Rewarding yourself with a sweet treat doesn't have to mean overloading on fats and sugar, writes DOMINI KEMP.
GUIDE BOOKS ARE handy tools, and in Ireland, there’s a good selection to choose from, including the Georgina Campbell guides and my personal favourites, the Bridgestone guides by John and Sally McKenna.
Because I regularly have to drive down to Cork, I’m often looking for a clean pit-stop, en route. The Cashel House Hotel, which is just over half-way, is perfect for soup, sambos, tea, scones and a quick stroll around the garden. Plus, their loos are immaculate. Other than that, there is a real lack of places to stop, even for plain old petrol. The new roads are great, but sometimes I think the guidebooks should incorporate a chapter entitled, “Safe places to pee when travelling around Ireland”, because some of these roadside cafes and petrol stations are grim, to say the least.
On my last trip, I was about to run out of petrol when neon signs proudly displaying prices per litre finally appeared on the horizon. I must have hit the worst petrol station shop in the world, because I kid you not, the healthiest food you could buy were highly processed “snack foods” or “breakfast bars”. There were no pieces of fruit, packets of nuts or dried fruit. The sad thing is that many of these so-called “healthy” cereal bars are full of high fructose corn syrup and partially hydrogenated vegetable oil, yet they market themselves as healthy alternatives.
I know it’s foolishly naive to imagine you could ever get something decent to eat in a petrol station, which is why I have become one of those annoying people who always packs dried fruit, water, oatcakes and fresh fruit for car or plane journeys. When you run out of your own stash, you are faced with the prospect of buying monstrous rubbish at exorbitant prices. The same goes for the cinemas. Why, oh why, can’t they get with the programme? Most of us do not want to eat slushy drinks that look like anti-freeze, or eat popcorn that is full of bad fats and up to 1,500 calories per large portion. Giant packs of cheap sweets that cost a fortune are unacceptable as the only sweet-toothed option. I feel like a real scrooge smuggling in my own food, but it makes me depressed that there’s no alternative, (although the Lighthouse and IFI cinemas are noteworthy exceptions to this rule of thumb).

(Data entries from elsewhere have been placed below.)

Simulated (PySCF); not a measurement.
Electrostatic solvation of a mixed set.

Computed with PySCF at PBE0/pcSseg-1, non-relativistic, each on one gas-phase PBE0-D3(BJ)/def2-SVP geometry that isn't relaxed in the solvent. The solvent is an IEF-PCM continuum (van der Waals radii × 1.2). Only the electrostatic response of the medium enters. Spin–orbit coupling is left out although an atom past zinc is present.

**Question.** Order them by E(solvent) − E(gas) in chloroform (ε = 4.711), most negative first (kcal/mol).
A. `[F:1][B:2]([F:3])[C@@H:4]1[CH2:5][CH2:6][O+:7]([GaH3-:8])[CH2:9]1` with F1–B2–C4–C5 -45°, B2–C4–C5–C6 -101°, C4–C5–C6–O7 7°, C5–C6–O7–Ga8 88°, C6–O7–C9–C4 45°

With this in mind, I have a really good recipe for granola bars that are made with olive oil instead of butter and are wheat-free, for coeliacs, who are often neglected. The other recipe is for scones. Mary, our super head chef in Cork, who has just had a baby boy, will have me shot if I publish her carefully guarded scone recipe, so here’s a safe alternative.
Granola bars
Don’t worry if you have to substitute one type of nut for another. You can also change the dried fruit.
45g pecan nuts
45g dried apricots, finely chopped
100g figs, finely chopped
45g dried sour cherries (or cranberries)
45g pumpkin seeds
30g sesame seeds
30g ground almonds
200g oats
a good pinch of cinnamon
100ml olive oil
4 tbsp honey
75g demerara sugar
Preheat an oven to 140 degrees/gas mark one. Lightly toast the pecan nuts for five to 10 minutes on a baking tray in the oven. Soak the apricots, figs and cherries in a small amount of boiling water for five minutes, then drain. Roughly chop the pecan nuts and then mix with all the other nuts, cinnamon and chopped fruit.
Heat the olive oil, honey and sugar in a small saucepan till the sugar dissolves, then mix with the fruit and nuts. Mix well and then line a tin with parchment paper (mine is a rectangular tin that measures 20cm in length). Using a wet spatula, pack the granola mix into the tin and smooth the top. Keep dipping the spatula into some water as this helps smooth it down without sticking. Bake for 25 minutes or until it is starting to go golden brown. Allow to cool fully, then remove from the tin and cut into bars. Wrap well in cling film and freeze, or keep in the fridge.
Raisin scones
Most scone recipes just use cream flour. This one is a little different, but does produce about 12 nice scones. Serve straight away with clotted cream and jam.
115g raisins
1 cup of black tea
270g cream flour
90g strong flour
4 tsp baking powder
100g unsalted butter, softened
100g caster sugar
2 large eggs
100ml milk
a splash of cream
a pinch of sugar
Soak the raisins in the tea for 10 minutes, then strain. Sift the flours and baking powder into a bowl. Cream the butter and sugar until light and fluffy. Beat the eggs gradually, then add the milk slowly. Don’t fret if it curdles. Fold in the flours and raisins. Mix well, then dump on to a sheet of cling film, wrap up well and refrigerate overnight.
When you’re ready to bake, pre-heat the oven to 200 degrees/gas six. Roll out the dough to two fingers thick and cut out scones with a cutter. Re-roll the scraps, and keep going till you have nothing left. Chill again, if you have the time, then glaze with a little cream mixed with the sugar. Bake for 15 minutes until the scones are golden brown.